Washington — A bipartisan pair of senators urged a federal court Thursday to continue blocking the Justice Department from moving forward with its $1.7 billion “anti-weaponization fund,” warning that it is an “immediate and dire threat” to the constitutional order and arguing it is designed to provide payouts to people involved in the Jan. 6, 2021, assault on the U.S. Capitol.

Sens. Bill Cassidy, a Louisiana Republican, and Cory Booker, a New Jersey Democrat, raised their objections to the fund in a friend-of-the-court brief filed with the court in eastern Virginia. A judge there temporarily blocked the Justice Department last week from taking any action regarding the program, including considering claims or disbursing funds, while she considers whether to grant longer-lasting relief.

In their filing, the senators said the judge should maintain her injunction and ultimately rule in favor of the plaintiffs challenging the fund, which include a former federal prosecutor who worked on Jan. 6-related cases.

“The Anti-Weaponization Fund presents an immediate and dire threat to our constitutional order and the authority of Congress,” Cassidy and Booker wrote. “Indeed, among other purposes, the Fund is designed to compensate the insurrectionists who stormed the U.S. Capitol on January 6th. The existence of the Fund strikes at the core of Congressional authority and our Constitutional order.”

The senators said that the fund violates the Constitution’s Spending, Appropriations and Appointments Clauses.

In their brief, they said they “respectfully urge this Court to recognize that what is at stake in this litigation is not an ordinary dispute about executive spending authority or the boundaries of the clemency power. It is a question of whether the machinery of democratic government may be turned, by design and with explicit intent, against the democratic foundations it exists to serve.”

The Justice Department announced the anti-weaponization fund last month as part of a deal to settle a civil lawsuit President Trump filed against the IRS in January over the leak of his tax returns by a former government contractor. The $1.7 billion fund aims to “provide a systematic process to hear and redress claims of others who suffered weaponization and lawfare,” according to the Justice Department.

The settlement gives five people who are appointed by the attorney general the authority to distribute payouts. The Justice Department did not specify who could benefit from the fund, but shortly after it was announced, several people convicted of crimes related to the Jan. 6 attack and Trump allies said they planned to apply for relief.

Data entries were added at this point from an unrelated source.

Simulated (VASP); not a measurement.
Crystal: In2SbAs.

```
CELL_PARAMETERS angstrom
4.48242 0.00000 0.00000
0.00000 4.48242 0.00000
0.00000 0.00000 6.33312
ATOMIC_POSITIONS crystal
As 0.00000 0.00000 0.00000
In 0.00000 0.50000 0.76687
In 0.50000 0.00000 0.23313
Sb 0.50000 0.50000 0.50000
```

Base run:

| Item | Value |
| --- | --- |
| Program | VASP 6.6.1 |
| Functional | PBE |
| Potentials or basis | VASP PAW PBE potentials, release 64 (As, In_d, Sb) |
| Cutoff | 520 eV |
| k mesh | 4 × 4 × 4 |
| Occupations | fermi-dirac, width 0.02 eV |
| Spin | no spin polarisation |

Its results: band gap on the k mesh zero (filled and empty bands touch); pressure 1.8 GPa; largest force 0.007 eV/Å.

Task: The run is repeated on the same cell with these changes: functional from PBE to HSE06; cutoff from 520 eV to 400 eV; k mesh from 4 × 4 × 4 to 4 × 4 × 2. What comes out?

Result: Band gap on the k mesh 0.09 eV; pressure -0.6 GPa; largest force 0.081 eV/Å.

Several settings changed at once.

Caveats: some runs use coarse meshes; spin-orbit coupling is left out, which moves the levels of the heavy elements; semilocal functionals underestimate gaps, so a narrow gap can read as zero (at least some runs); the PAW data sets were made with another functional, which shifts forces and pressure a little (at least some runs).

Republican and Democratic senators swiftly objected to the program, particularly because of concerns that people involved in the Jan. 6 Capitol assault could be awarded money. The fund threatened to derail a $70 billion package to fund Immigration and Customs Enforcement and Border Patrol through a process known as reconciliation. The Senate on Thursday convened to move forward with the legislation, though Democrats and some Republicans are expected to force votes aimed at limiting the fund.

Cassidy, who recently lost his primary election to an opponent backed by Mr. Trump, is among the GOP senators who have expressed issues with the anti-weaponization fund.

Amid the backlash, the Justice Department said it would stop work on the program and comply with the court’s temporary decision. Acting Attorney General Todd Blanche also told a House committee Tuesday that the administration is “not moving forward with the fund,” but would not commit to putting it in writing. 

Still, Blanche’s assurances, particularly when coupled with Mr. Trump’s continued defense of the program, have done little to assuage skeptical senators. 

In their court filing, Booker and Cassidy argued the “anti-weaponization” program is an “end-run” around Congress’s power of the purse and the Senate’s advise and consent role in presidential appointments. They said the fund “presents a threat to our constitutional democracy” by potentially providing payments to Jan. 6 rioters, many of whom were pardoned by Mr. Trump on his first day back in the White House.

“Regardless of the Executive Branch’s authority to extend clemency to those defendants, the further step of affirmatively compensating them from public funds transforms a decision not to punish into a declaration that the conduct itself was legitimate and deserving of remedy,” Cassidy and Booker wrote. “The gravity of that transformation cannot be overstated.”

The two senators framed the fund as part of a “scheme deliberately designed to recast insurrectionists” as victims and “legitimate prosecutions as persecution.”

“To deliberately deploy public funds, in violation of the Constitution and the laws of this nation, to compensate these perpetrators is to use the machinery of democratic government to subsidize an attack on that government’s most fundamental processes,” the senators said.